By Michael Ormsby
Why do only 2% of the 39 million Americans without a high school education attempt to get a GED® diploma each year? What exactly is expected on the GED tests, and why do so many people fail? What does passing the GED test take? Why is the adult basic education infrastructure failing to educate the undereducated in this country?
The primary thing the GED test measures is thinking skill: the test taker’s ability to comprehend, apply, synthesize, evaluate, and analyze. Most adult basic education programs follow the same curriculum used in high school, focusing on teaching facts and skills instead of teaching analysis, evaluation, and other thinking skills. But adult literacy is more about thinking than about disconnected facts. Not only is a high-school style curriculum not relevant to the skills people need in the workplace and life, but it is taught in the traditional factory school approach. It is failing, just as the high school system is failing. The students who succeed with this approach have already passed high school. Students who dropped out of high school need a different approach to adult basic education.
The report The Silent Epidemic describes a study supported by the Bill and Melinda Gates Foundation which found that most high school dropouts leave school because they found school uninteresting, boring, and not relevant to their lives. The majority of these students had grade point averages of C or better and could have succeeded in school had they continued. To reach these students with adult basic education, more than a traditional classroom approach… the approach they found uninteresting, boring, and irrelevant… is needed.

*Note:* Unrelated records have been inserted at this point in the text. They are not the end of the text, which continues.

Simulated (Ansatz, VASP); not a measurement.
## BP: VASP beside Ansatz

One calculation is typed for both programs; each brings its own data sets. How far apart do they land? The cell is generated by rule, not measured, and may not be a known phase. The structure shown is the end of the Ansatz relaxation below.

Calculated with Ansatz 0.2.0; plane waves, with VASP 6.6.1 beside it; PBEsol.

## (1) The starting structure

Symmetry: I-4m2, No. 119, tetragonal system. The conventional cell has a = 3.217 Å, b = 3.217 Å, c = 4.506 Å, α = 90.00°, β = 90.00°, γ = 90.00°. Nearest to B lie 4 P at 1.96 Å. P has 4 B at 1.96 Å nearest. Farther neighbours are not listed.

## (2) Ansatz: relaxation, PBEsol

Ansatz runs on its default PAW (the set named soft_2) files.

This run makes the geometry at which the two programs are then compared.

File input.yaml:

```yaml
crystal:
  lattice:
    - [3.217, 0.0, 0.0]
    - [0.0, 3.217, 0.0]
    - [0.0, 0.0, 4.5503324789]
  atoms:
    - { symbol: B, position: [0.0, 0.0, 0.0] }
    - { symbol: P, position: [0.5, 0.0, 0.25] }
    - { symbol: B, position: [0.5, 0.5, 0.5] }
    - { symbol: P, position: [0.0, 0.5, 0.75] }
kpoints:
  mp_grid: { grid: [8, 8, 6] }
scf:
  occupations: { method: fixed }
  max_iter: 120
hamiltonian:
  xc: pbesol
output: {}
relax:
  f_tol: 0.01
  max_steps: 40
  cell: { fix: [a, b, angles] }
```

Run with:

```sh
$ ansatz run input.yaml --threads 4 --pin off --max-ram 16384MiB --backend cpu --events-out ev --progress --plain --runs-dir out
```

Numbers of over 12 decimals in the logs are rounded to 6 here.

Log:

Adult basic education faces challenges beyond students’ disillusionment with traditional classrooms. Adult basic education GED programs, in replicating a high school curriculum, replicate high school’s shortfalls, as well. Students who were unable to learn in high school can be lost in the GED classroom. GED students come to adult basic education with varying abilities and skill levels, and the traditional high school curriculum expects students to be prepared for whatever level of material is being taught that day in class. The same material is taught to all students, whether they are prepared for it or not. Many GED students have gaps in their education that need to be addressed, gaps that they are embarrassed by or even may not realize.
The GED test has evolved into a sophisticated set of five exams that require the candidate to demonstrate a high level of understanding and skill in mathematics, science, social studies, reading, and writing. The GED tests have gleaned the most important skills from the high school curriculum, those that will most help an individual find success in today’s job market: critical thinking, evaluation, making inferences, and problem solving.
The solution for the failing adult basic education system is to put the educational choice into the hands of the learner themselves. Effective online educational solutions very often better meet the needs of the adult learner by allowing them to take control of their own learning and avoid the traditional classroom environment altogether. Online distance learning GED programs offer individuated instruction by their very nature; each student chooses his or her study program and study pace, so students can focus on filling the gaps in their own educations in a non-threatening, self-controlled environment.
Online GED programs allow the student to learn at his or her own speed, and more importantly to be able to go back and relearn forgotten basic numeracy and literacy skills. The best GED online study programs are designed to replicate traditional apprentice training, where the material is carefully customized to the needs of the learner and made relevant to the learner’s life. Effective online GED programs can have a higher success rate than traditional adult basic education classrooms, by providing a customized, personalized “teacher” working directly with each student.